Bitcoin slumped to its lowest this year, tumbling as much as 10 percent to reach $4,300 and taking losses in the world’s best-known digital coin to 25 percent within a week.
Other smaller coins skidded sharply as a broader cryptocurrency sell-off, said by traders and market makers to be rooted in heavy selling at leveraged Asian exchanges, gathered steam.
Bitcoin had been relatively stable for a few months suggesting that it might be of use. But now it has sunk as far as $4,327, its lowest since October 2017. By mid-afternoon yesterday, it was trading around $4,750 on the Bitstamp exchange.
Ripple's XRP XRP=BTSP and Ethereum's ether ETH=BTSP, the second and third-largest coins, fell as much as 14 and 16 percent respectively before clawing back losses in US trading hours.
To be fair Tuesday’s falls coincided with broader drops in financial markets. European shares fell as poor retail results, and weakness in Apple dragged down Wall Street.
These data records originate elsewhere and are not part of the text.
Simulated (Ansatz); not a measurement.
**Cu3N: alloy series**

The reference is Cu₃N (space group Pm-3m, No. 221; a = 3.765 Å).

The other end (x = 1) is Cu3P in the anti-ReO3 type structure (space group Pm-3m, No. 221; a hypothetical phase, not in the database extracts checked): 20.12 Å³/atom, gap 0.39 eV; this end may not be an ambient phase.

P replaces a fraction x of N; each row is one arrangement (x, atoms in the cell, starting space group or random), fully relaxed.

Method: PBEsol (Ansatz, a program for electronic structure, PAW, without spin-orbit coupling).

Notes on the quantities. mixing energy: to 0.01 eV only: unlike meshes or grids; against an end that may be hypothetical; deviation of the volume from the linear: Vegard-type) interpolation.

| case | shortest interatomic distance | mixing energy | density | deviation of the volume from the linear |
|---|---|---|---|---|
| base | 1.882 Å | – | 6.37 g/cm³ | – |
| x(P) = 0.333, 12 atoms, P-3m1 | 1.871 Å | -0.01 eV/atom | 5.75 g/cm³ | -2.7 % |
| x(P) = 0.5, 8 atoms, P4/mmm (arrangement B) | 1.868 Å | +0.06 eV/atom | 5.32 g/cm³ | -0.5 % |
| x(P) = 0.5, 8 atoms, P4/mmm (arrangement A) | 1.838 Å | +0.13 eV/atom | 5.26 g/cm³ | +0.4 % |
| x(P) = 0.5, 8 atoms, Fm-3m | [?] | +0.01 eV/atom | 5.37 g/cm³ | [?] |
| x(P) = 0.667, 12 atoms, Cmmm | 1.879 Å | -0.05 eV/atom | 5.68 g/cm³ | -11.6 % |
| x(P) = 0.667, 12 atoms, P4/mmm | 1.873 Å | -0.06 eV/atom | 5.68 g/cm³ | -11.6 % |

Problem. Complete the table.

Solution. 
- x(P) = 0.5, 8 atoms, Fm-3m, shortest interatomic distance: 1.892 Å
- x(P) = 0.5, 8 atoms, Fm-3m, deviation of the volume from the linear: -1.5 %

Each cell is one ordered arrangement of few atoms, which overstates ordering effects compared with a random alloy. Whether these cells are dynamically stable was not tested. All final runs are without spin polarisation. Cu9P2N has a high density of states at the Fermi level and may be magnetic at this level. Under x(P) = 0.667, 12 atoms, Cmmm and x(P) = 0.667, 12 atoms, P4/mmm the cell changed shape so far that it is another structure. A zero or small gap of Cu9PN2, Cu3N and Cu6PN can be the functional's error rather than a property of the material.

But Bitcoin has plummeted over 75 percent this year from a peak of $20,000 touched in December as retail investors piled into one of the biggest bubbles in history.
Traders and market makers blamed bitcoin’s slide on heavy selling at leveraged exchanges in Asia such as Hong Kong-based OKEx and Bitmex. Few exchanges in the West lend bitcoin to traders, making the Asian venues popular with speculators.